The presentation from last week’s Systems, Cities and Sustainability Mobility Summit are now available. I’ll expand on material new to regular Future Perfect reader’s over the coming weeks. Download Coordination in the Future Urban.
The slide below shows a dual SIM card that can be found in countries with a high proportion of pre-paid phones, a significant number of highly price sensitive consumers and an evolved mobile phone repair culture. It’s a relatively simple street hack that combines two SIM cards into one SIM card form factor – enabling a regular phone to support multiple phone numbers on one phone. Imagine having AT&T + T-Mobile on one device. Click to enlarge photo.
The hack is a response to an existing behaviour – the practice of carrying separate SIM cards in order to reduce communication costs. It typically costs more to call someone on a different operator than the same and before this hack these consumers were willing to put up with the hassle of turning off the phone, switching in a new SIM card, and waiting for the phone to reboot.
Whilst in the short term it’s something that will help consumers shave a few cents off their communication costs, it’s the long term implications that should interest you service and system designers. In many parts of the world the mobile phone number functions as an increasing important form of identity, a single device may be shared amongst a family, friends or even village and the device is the enabler for activities ranging from banking and money transfers to capturing and sharing experiences. If, for the sake of argument a phone number is equivalent to a bank account what does it mean to have two or four or forty supported on one device? And returning to the issues discussed at the summit – what are the implications if the mobile device becomes the primary interface through which we view the city and access its infrastructure?

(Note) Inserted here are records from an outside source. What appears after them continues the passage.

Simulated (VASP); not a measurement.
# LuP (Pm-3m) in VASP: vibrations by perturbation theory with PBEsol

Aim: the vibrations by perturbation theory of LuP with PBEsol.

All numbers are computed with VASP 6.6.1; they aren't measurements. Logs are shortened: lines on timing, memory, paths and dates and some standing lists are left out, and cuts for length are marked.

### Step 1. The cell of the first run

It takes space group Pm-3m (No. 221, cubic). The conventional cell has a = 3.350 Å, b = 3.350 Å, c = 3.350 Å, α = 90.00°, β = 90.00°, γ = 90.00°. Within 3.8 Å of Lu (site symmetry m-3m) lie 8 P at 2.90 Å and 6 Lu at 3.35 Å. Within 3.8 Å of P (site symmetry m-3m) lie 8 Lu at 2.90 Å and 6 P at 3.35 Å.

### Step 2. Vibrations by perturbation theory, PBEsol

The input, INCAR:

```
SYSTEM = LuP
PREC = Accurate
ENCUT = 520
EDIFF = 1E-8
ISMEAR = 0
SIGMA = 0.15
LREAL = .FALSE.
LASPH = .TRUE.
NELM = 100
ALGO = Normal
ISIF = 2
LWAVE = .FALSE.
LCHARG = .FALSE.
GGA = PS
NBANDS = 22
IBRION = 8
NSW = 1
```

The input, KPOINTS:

Yeah you’re right – the hack is far from perfect – since most phone user interface’s are not designed to support multiple SIM cards features such as the call log are compromised. And yeah there are already a few phones out there that support multiple SIM card slots. Clever you. But it is another example of a lo-fi hi-tech something that you can find today on the streets of Accra and Kampala but are unlikely to yet find in Tokyo, London or San Francisco.
SIM card photo photo taken by colleague Younghee Jungr during our Accra field study. Top photo of Ho Chi Minh City during morning rush hour.